The farewell concert fell on Fat Tuesday. A little impishness was in order.

Mary Lou Cooper plunked a heavy-duty Dolly Parton wig on herself and one on her surprised husband for the song “I Wonder Where You Are Tonight.”

A little sheepishly, Don Cooper on rhythm guitar said to his wife on the fiddle, “I’ll back you up a little.”

“You better back me up big time,’’ Mary Lou replied. “This is a duet!”

Few bands stick together as long as 11 years, but Wild Oats ’n Honey had done it, starting when the fiddle, banjo, bass, guitar and mandolin players were gainfully employed. Now, with members retiring from their professions and trickling out of the Bay Area, they drew one last standing-room-only crowd on February 28 to Sam’s Bar-B-Que in San Jose, where they had appeared nearly every month for the past four years.

Wild Oats ’n Honey got together because of a church sermon. A new minister at Foothill Covenant Church in Los Altos observed that churchgoers didn’t know much about one another. “For example,” Don Cooper remembers him saying, “who knows about the congregant who plays the fiddle with her husband on mouth harp and guitar?”

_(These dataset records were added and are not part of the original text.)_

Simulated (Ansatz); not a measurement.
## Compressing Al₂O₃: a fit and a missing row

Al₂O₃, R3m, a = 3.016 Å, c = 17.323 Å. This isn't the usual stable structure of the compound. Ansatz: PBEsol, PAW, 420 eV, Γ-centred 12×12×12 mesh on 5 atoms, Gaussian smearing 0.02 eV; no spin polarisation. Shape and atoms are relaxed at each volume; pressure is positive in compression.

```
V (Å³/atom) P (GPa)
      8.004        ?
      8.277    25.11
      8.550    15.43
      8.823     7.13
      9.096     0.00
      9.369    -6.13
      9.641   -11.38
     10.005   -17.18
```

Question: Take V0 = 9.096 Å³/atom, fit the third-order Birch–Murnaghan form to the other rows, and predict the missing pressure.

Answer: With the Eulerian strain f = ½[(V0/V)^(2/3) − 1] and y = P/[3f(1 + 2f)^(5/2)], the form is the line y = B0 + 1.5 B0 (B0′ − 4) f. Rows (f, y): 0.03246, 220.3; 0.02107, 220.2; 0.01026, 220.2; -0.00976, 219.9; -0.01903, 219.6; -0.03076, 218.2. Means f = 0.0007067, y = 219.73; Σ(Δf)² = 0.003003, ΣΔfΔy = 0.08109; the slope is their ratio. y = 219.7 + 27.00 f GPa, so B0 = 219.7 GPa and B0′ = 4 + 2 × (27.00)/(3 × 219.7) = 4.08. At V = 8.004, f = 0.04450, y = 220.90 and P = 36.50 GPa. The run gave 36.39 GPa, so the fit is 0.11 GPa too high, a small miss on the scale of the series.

A banjo player introduced himself to Mary Lou and Don, and their jam jelled so nicely that he invited a guitar-playing co-worker and a player his barber knew. Mary Lou recruited her cousin, another fiddler. Rounding out the group were sound engineer Willy Lange­veld and bassist Ralph Nelson, PhD ’73, both physicists at the Stanford Linear Accelerator Center. “We’re two people larger than most bluegrass bands,’’ Don Cooper says—another reason to appreciate the group’s longevity.

The musicians’ first gig was at a Neighbors Abroad fund-raiser in 1995, and they soon settled into a songbook of sweet bluegrass and Western swing. Their sound has been captured on four CDs, including a live show from Sam’s.

Cooper, who retired from family dentistry in 1999 and moved to Lake Tahoe, did not play music at Stanford. Coming from Loyola High School in Los Angeles, he was sent north on the Starlight overnight train by his parents and got busy with a psychology and pre-dentistry major. He worked as a hasher at Toyon Hall’s El Campo eating club, where the pay was three meals a day for serving two. He took up the guitar later, when he found himself the single father of two babies in diapers. “Kumbaya” and Joan Baez songs came to the rescue. Cooper says, “I went to a San Jose hock shop, bought a guitar for $12 and learned to play it. Those were long nights.”

Although the concerts are over, Cooper, 74, will maintain the band’s website, www.wildoatsnhoney.com. “It’s conducive to a reunion,” he says. And it feeds his belief in an aphorism he heard early on: “Music self-played is enjoyment self-made.”